After showing off the grand exterior of SpaceX's new spaceship during the Saturday presentation in Texas, CEO Elon Musk has tried to offer a peek into the spaceship’s interior via a video along with insights on the company’s space plans.

On Monday, SpaceX uploaded a 2-minute video on Youtube painting the futuristic vision of how it wants to ferry humans to Mars and other planets on affordable costs on the emerging Starship.

But the video was technically unlisted on Youtube. It appeared later on a new site that SpaceX created to promote the Mars Starship.

The Saturday presentation by the SpaceX CEO gave a comprehensive design update about Starship and Super Heavy, the reusable spacecraft and rocket that will be used for Mars colonization.

Musk gave the presentation standing before the newly assembled stainless-steel Starship Mk1, the prototype of the 100-passenger spacecraft.

The video unveils the vision of Musk on the Starship and how it could become the first reusable launch system. SpaceX animation details the vision on the Mars plan.

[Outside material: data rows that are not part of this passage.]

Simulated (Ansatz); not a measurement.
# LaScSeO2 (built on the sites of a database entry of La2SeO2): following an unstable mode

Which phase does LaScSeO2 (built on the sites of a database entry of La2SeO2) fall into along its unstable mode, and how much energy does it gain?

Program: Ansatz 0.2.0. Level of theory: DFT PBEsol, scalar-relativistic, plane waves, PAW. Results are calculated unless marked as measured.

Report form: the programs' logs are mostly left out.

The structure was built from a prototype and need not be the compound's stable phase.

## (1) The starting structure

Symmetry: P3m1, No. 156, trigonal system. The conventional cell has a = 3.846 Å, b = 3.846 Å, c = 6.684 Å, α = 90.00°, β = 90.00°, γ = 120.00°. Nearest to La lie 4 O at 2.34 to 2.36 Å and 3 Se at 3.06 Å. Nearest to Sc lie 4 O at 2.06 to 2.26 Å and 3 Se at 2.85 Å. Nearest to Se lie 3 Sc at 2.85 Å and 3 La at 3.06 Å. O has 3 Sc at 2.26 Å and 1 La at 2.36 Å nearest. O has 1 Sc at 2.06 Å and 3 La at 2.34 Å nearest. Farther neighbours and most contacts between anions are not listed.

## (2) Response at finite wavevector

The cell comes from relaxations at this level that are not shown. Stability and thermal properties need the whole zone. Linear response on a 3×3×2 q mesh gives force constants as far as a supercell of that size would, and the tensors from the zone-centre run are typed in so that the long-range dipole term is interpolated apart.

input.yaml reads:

The 2-stages starship system will have one 164 foot tall starship spaceship proper and a 223-foot tall booster.

The animation shows how it would fire back to the land on its own after the spaceship detaches above a certain altitude and start going ahead under its propulsion.

On Oct. 1, Tuesday Musk also posted a 10-second video on Twitter that showed the cargo bay of the spacecraft with its a whopping 30 feet width and a sumptuous glimpse of the interior of the 165-foot-tall Mk1.

The prototype Mk1 will use three next-generation Raptor engines in proto tests whereas the final version will have six Raptors, and the Super Heavy will use 37 Raptor engines.

The 146-foot stainless steel Mk1 is expected to make its first flight in another two months. The prototype will launch an uncrewed, 12-mile-high jaunt into the skies above the South Texas facility of SpaceX.

NASA plans on Mars

Meanwhile, the search on Mars facts by NASA is making progress after its Mars Rovers experiments.

The InSight mission of NASA involving a stationary probe's seismometer started listening out for quakes on Mars since late 2018.

spaceX
Pictured is the exterior of SpaceX headquarters in Hawthorne, California as seen on July 22, 2018. ROBYN BECK/AFP/Getty Images

Seismic activity is key to the knowledge about the interior of a planet.

InSight landed on Mars in November 2018. After a long lull, it recorded a strong seismic signal on April 6 and it was a probable quake within the planet.

InSight then detected more than 100 events and researchers said 20 of them could be Martian quakes.